You’re drifting along your favorite channel or bay area and suddenly it sounds as if it’s raining outside. You look skyward and you see there’s no chance for rain, but the water looks as if it’s raining with dimples and splashes everywhere. Suddenly, the surrounding water explodes with the spray of baitfish being savagely attacked by large bluefish and bass. Have you figured out what’s going on?

What you’re witnessing is the start of the fall migration and it’s been going on for a couple of weeks with plenty more to come. It’s exactly why I’m always preaching not to put the boat way after Labor Day. What we have this year are millions of baby bunker, or what we call “peanut” bunker working their way out of our bays and estuaries. Bass and blues love gorging on these tasty three to four-inch morsels and this can be some of the most exciting action of the year, with the best chance for putting a real trophy in the boat.

Using the actual forage base of a predator is always a step in the right direction and there is a certain technique to using live, baby bunker or any live bait for that matter. You need a livewell because bunker, large or small do not survive well without fresh, running seawater. Another tip; the live-well needs to be circular in shape because the nature of bunker is to continually swim. If the live well is square, they “nose” themselves into the corner, stop swimming and die.

So to gather your bait you have two options. Get it yourself or buy it from the tackle shop. This is one case where fresh frozen is just not going to cut it. You really want live bait! If your local tackle doesn’t have live bunker, you can learn to throw a cast net and gather your own, or snag some bait. Using a small, number #1 treble hook, with a small split shot or rubber core sinker just above it, cast your line into the school of bait fish and pull sharply, snagging the bait and putting it in the well. These schools are so thick it is easy to snag your own.

RIGGING. Once you’ve gathered enough bait, several dozen pieces or so, the next step is to rig your baits. Baby bunker can be delicate in nature so handle them gently. Using a #1 treble hook, tie off a three-foot section of 40 to 50-pound leader material to your hook. Now tie that to a three-way swivel and attach it to your running line. Next step, tie a section on mono to your three-way swivel for your sinker. Start with about six to 18 inches of length and tie off a loop for quick changing sinkers depending on tide conditions, you want to use a light a weight as possible.

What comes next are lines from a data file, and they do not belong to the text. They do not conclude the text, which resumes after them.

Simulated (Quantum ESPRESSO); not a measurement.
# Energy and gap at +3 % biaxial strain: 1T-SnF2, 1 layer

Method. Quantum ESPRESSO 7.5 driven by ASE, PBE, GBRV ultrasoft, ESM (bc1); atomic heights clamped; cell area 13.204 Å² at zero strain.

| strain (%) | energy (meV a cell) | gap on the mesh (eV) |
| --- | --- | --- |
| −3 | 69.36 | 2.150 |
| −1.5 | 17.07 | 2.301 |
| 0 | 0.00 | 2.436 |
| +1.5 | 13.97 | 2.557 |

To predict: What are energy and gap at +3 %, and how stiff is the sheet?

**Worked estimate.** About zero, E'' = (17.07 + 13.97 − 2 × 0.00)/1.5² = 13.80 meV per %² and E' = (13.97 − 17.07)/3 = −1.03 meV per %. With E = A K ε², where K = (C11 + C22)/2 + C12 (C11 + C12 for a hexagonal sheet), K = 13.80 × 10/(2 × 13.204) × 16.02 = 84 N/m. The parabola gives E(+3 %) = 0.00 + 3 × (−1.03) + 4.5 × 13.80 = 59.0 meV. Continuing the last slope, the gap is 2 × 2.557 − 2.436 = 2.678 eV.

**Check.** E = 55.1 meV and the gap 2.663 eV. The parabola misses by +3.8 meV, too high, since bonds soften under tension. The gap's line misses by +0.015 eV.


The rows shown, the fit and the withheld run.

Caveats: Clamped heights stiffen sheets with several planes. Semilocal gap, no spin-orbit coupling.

You want to start fishing close to the bottom because large fish usually feed from the bottom of the bait school. If this doesn’t work, lengthen the sinker line and experiment until you find the depth at which the fish are feeding. Don’t be fooled by splashing and feeding activity on the surface, what you see on the surface is only a fraction of what goes on below.

Now take your treble and hook, and hook only one of the treble points through the bottom of the chin and through the nostril of the baby bunker. Lower your line to the bottom and hold on. There is no mistaking the take on a bay bunker by blues and bass. When using treble hooks, you don’t want to let the fish run with the bait. When you feel the bite, set the hook immediately and hold on! You can also let the baby bunker free swim without any weights. This can work very well at times too.

TIPS. When you find a school of bunker, start fishing the school and stay with it as it moves through the channel or bay. No matter how far it moves, stay with them, the fish will cooperate. Make sure you have the tackle to do the job. I use Berkley Big Game 40-pound test on my Ambassadeur 7000 reels with a rod that can do battle with big bass.

TACKLE. When it comes to fishing with live bait, you have to expect to catch BIG fish. Bass to 40 pounds are not uncommon when fishing like this. Your tackle has to be strong enough to handle this battle so you come out on top. I use an Ambassadeur 7000 reel spooled with 30 to 40-pound Big Game line. My rod is a Seeker BS85-7, which has enough backbone to handle large game fish yet a soft enough tip to allow the bait to swim freely. When a big fish takes the bait, you point the rod at the fish and when the line comes tight set the hook as hard as you can.


LIVE EELS: This is just one example of many rigs for stripers on the East Coast. Tie a 3-way swivel to the running line (40-pound test), while tying a lighter (15# test) piece of mono (12 to 18 inches) with a sinker loop to act as a breakaway to the other eye. Next, use a 3/0 or 4/0 short shank tuna hook tied to a three-foot (slow tide) or six-foot (fast tide) leader of 50-60-pound test leader, connected to the remaining eye. The eel is hooked from below the chin and out an eye socket, then fished with the sinker a couple of handle turns off the bottom. When you feel a bump, “bow” to the cow, let the line come taught and set the hook…hard!

ONE HOOK RIGS: When trolling live forage for game fish, hook size depends on the bait, not the game fish! Use the lightest hook you can get away with, so the bait survives the ordeal. Live bait must stay alive! Tie hook to a short length of leader attached to a barrel swivel to diminish line twist. Hook bait through fleshy part of the back just behind the head, or place hook through hollow area between nostrils as in the case of herring.

TWO HOOK RIG: Use this rig when game fish seem to find the area of a bait without the hook. Using a barrel swivel rated for 50-75 pounds tied directly to your running line, tie off two equal lengths (8-12 inches) of mono or braided wire (for toothy critters) to the other eye. Use 6/0 hooks and tie to the equal lengths of line. Insert one hook in the nose and the other in the tail of the bait. This allows bait to swim freely while on the drift, doubling chances of a hook up.

WEAKFISH & SEA TROUT: Use whole crabs (3 inch diameter) or shedder crabs when possible. Use a 4/0 to 6/0 hook tied to an 18 to 24-inch leader which in turn is tied a barrel swivel. This can be fished on the drift, with sinkers or from the surf. Use a rubber band to hold crab onto hook.